Why is this Linear Classifier algorithm wrong?

Question

I specify 'n' amount of points. Label them +1 or -1. I store all this in a dictionary that looks like: {'point1' : [(0.565,-0.676), +1], ... }. I am trying to find a line that separates them - i.e. points labeled +1 above the line, those -1 below the line. Can anyone help?

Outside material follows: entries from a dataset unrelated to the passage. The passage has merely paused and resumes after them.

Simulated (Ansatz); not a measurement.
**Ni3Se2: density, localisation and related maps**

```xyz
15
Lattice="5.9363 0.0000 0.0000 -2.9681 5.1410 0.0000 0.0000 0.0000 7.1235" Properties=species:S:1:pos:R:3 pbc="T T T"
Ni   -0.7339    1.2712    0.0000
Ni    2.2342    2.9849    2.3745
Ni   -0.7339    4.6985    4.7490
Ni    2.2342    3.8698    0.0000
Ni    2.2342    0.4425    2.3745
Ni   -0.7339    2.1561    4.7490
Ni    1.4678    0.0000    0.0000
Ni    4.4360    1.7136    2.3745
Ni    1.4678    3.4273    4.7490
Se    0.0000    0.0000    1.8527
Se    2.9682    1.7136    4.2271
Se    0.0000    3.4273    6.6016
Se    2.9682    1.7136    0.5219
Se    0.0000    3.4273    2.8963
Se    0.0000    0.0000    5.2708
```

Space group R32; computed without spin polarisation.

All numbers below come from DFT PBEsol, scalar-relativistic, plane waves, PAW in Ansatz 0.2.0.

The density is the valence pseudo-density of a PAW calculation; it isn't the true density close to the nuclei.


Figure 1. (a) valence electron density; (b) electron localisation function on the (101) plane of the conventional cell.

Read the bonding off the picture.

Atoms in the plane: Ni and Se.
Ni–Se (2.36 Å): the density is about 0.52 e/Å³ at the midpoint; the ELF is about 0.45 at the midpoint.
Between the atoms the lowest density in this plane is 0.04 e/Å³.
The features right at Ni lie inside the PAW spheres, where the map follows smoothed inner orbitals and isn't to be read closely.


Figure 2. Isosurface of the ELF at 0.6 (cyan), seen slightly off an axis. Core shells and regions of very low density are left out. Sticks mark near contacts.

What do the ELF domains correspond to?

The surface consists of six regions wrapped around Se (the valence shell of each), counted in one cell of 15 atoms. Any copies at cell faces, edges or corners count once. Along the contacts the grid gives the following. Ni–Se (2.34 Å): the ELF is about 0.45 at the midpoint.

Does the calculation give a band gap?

I'm trying to apply w = w + y(r) as the "learning algorithm", w is the weight vector y is +1 or -1, r is the point

The code runs but the separating line is not precise - it doesn't separate correctly. Also, as I increase the number of points to separate, the line gets less efficient.

If you run the code, the green line is supposed to be the separating line. The closer it get to the slope of the blue line (the perfect line by definition), the better.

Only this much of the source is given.